Can we successfully overturn the evidences presented by archeologists for the great antiquity of man in America, and his continuous occupancy of it, and the fact of his stone age culture, not an iron and steel culture? Can we successfully maintain the Book of Mormon’s comparatively recent advent of man in America and the existence of his iron and steel and domestic animal, and written language stage of culture against the deductions of our late American writers upon these themes? (Id. III, 47f).

He then concludes, "The recent accepted authoritative writers leave us, so far as I can at present see, no ground of appeal of defense — the new knowledge seems to be against us" (Id. III, 48). Nevertheless, he submits these unresolved conflicts to the main authorities of the church since "in the meantime there may have occurred to your more enlightened minds a solution to all these problems, that will cause all our difficulties to disappear. Mostly humbly I pray it be so..." (Id.).

A Book of Mormon Study

Historian Roberts’ inquiring mind was not content to end the matter with his examination of the conflict between the Book of Mormon and the newer scientific information about the early inhabitants of America. During this time he saw further difficulties, and he set them down in a 291-page manuscript, entitled, "A Book of Mormon Study" (hereafter as BMS), collecting such evidence as he could find against the divine origin of the Book of Mormon. Although a copy of a letter kept with this manuscript shows that Roberts saw that such an investigation "would very greatly increase our difficulties," he determined to pursue it steadfastly and concluded his letter by pointing out:

It is not necessary for me to suggest that the maintenance of the truth of the Book of Mormon is absolutely essential to the integrity of the whole Mormon movement, for it is inconceivable that the Book of Mormon should be untrue in its origin or character and the Church of Jesus Christ of Latter-day Saints be a true Church. (Letter to President Heber J. Grant and Council and Quorum of Twelve Apostles, March [date torn off].)

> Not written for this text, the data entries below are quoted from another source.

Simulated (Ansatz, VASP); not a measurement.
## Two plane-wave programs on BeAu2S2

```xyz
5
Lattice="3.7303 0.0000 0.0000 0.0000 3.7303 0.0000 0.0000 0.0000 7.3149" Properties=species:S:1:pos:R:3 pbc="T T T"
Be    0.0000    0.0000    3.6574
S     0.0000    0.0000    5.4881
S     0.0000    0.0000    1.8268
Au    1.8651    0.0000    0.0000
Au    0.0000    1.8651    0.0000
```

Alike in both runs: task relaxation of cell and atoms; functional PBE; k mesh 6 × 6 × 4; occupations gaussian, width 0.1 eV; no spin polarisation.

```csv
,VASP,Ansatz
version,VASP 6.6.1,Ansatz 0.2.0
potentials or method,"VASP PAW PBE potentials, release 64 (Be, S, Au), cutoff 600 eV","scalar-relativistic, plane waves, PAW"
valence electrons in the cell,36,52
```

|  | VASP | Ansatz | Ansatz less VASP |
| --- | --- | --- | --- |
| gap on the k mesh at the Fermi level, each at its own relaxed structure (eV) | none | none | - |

"A Ground Plan For The Book of Mormon"

It is truly amazing to see the unrelenting manner in which Roberts continues to pursue the problems connected with the origin of the Book of Mormon. In most of Part I of his study he sets forth the material which the Book of Mormon had in common with the supposed "knowledge" of Joseph Smith’s day about the early inhabitants of America. Since a good deal of this "knowledge," in light of more careful investigation, is now known to have been misinformation, the Book of Mormon’s agreement with it argues that the work is simply a nineteenth-century fictional production (what Roberts later speaks of as a "wonder-tale") and not an authentic work from ancient America.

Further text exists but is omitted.